The US market for eCommerce services will boom as firms grapple with complex Internet initiatives linking internal technologies and processes to suppliers and customers. According to a new Report from Forrester Research, Inc. (Nasdaq: FORR), average eCommerce help budgets will rise from $750,000 in 1999 to $1.5 million in 2001. The increased demand for eCommerce technical, strategy, marketing, and design services will contribute to a compound annual growth rate of 59%.

“Firms moving beyond basic Web storefronts will engage service providers to help them deconstruct existing business models,” said Christine Spivey Overby, associate analyst in IT Management Research. “Companies will engage eCommerce help vendors to untangle site architecture so they may provide 99.999% uptime and support multiple third parties. In addition, eBusinesses will seek assistance developing consumer-facing sites that enable them to capture and retain affluent online shoppers, who will account for 74% of online spending in 1999.”

To size the demand for eCommerce help, Forrester built a model that divides that market into four segments: technical, strategy, marketing, and design services. As Y2K and ERP work winds down, firms will spend heavily on Web-specific technical services, which will constitute 50%, or $32 billion, of the overall market in 2003. Application integration will lead the technical services market, as an $18.3 billion gold mine. Forrester expects the market for eCommerce package implementation to reach $5.1 billion in 2003. Finally, as companies retire non-Y2K-compliant legacy systems and step up their eBusiness efforts, eCommerce applications will rise from 4% of the total application portfolio today to 35% in 2003, creating a demand for custom development services that will reach $8.6 billion in 2003.

In an effort to determine the Internet’s impact on their businesses, Forrester predicts that the market for online strategy services will grow at a compound annual rate of 83% over the next four years. Firms are increasing the number of Web connections with customers and suppliers, resulting in processes that extend beyond the enterprise. Managing the cultural change, including internal politics, global versus local disputes, and cultural inertia, will increase demand for organizational consulting, creating a market of $3.3 billion in 2003.

Online marketing services, which include campaign analysis, branding strategy, and creative development, will grow from 4% to 16% of the commerce help market as firms employ eCommerce integrators to establish their presence online. By 2003, design services will also expand, with user interface (UI) activities sharing the stage with content management services as firms spend more outsourcing dollars on organizing dynamic content.

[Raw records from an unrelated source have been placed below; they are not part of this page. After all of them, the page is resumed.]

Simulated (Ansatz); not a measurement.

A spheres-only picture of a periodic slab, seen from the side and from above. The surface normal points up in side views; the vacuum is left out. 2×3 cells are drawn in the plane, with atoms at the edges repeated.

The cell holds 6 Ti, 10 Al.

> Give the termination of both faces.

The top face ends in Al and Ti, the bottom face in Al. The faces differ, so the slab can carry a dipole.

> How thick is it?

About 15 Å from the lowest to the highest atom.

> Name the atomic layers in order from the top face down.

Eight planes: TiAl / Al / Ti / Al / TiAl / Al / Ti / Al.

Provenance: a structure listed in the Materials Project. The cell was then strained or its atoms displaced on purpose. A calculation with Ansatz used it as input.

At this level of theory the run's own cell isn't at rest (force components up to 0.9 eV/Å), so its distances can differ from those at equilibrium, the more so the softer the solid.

“After engaging an eCommerce integrator for projects like integrating order fulfillment across a supply network, companies will seek help managing these external technologies and processes,” added Overby. “The eBusiness services market will further expand as new outsourcing intermediaries emerge to provide unbiased assessment of service vendors. In late 1999 and 2000, the international demand for eCommerce services intensifies as leading overseas markets cross the commerce threshold — a window of opportunity in which a country’s public and private sectors must act to participate fully in eCommerce hypergrowth.”

For the Report “Sizing eCommerce Services,” Forrester interviewed 50 companies using eCommerce outsourcers and found support budgets ranging from $250,000 to $25 million. In 2001, respondents expect to allocate 28% of total eCommerce help dollars to new development or package implementation and 26% on marketing initiatives.